The Gaijin 05-20-2009 08:36 AM

Quote:

Originally Posted by cantdrv55 (Post 4673377)
A female coworker looked me up and down today and said I'm such a metrosexual. When I asked her if that was a compliment or not, she said I clean up well so she was complementing me. Usually I wear Dockers pants, a casual shirt and a sportcoat. Today I was sporting spit-shined dress shoes, a dark blue two button suit, shirt w/o tie and a haircut which apparently qualifies me for metrosexuality. I guess every girl does go crazy 'bout a sharp dressed man.

Got any metrosexual tendencies?

A suit & tie and haircut down not make one "metrosexual".

That would be buffed nails and too tight clothing.

Rick Lee 05-20-2009 08:41 AM

How about these poseurs in the gym who have to be in front of mirrors when they lift AND use a weight bench to rest their power drink bottle upon? I hate them all.

flatbutt 05-20-2009 08:50 AM

8% Metro...damn that creme' brulee!!!

m21sniper 05-20-2009 10:22 AM

Quote:

Originally Posted by 71T Targa (Post 4674191)
On another note, I'll forever picture Sniper like this:
http://t6.tagstat.com/image03/5/ab20/800u052tqIw.jpg

My latest comment on that pic (which is being used as an advertising banner for one of the dating sites i'm on, to crosslink to other dating sites- of course i'm not getting a dime for it, but it's flattering just the same.)

Danyella S says:
Delete | Report Spam
You are truly the most beautiful creature....

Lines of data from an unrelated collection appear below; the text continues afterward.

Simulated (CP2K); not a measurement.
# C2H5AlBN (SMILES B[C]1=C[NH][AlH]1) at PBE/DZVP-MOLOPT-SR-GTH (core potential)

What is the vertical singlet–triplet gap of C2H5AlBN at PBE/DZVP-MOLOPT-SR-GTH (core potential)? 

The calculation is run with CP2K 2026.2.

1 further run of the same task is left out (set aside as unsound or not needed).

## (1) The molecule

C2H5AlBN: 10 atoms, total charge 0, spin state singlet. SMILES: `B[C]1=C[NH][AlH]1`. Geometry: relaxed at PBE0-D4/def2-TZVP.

There's that beautiful word again. Hahaha.

I get about 60 email messages a day because of that pic. Had some 18yo chick from tennesee tell me last week she will never look at the ocean without thinking of my eyes again. Bwahahahahaha. ;)

berettafan 05-20-2009 10:28 AM

metrosexual means if you thought nobody was looking you'd play the meat flute.

Dottore 05-20-2009 10:30 AM

Double post sorry

Dottore 05-20-2009 10:31 AM

I am 51% Metrosexual.

51%.

Dinner parties and creme brulee were my downfall...

m21sniper 05-20-2009 10:34 AM

I don't think of you as meterosexual, just, erm, what's a good word? Jet setish?

Meterosexual- that's the dude on page 1 of this thread with the purse.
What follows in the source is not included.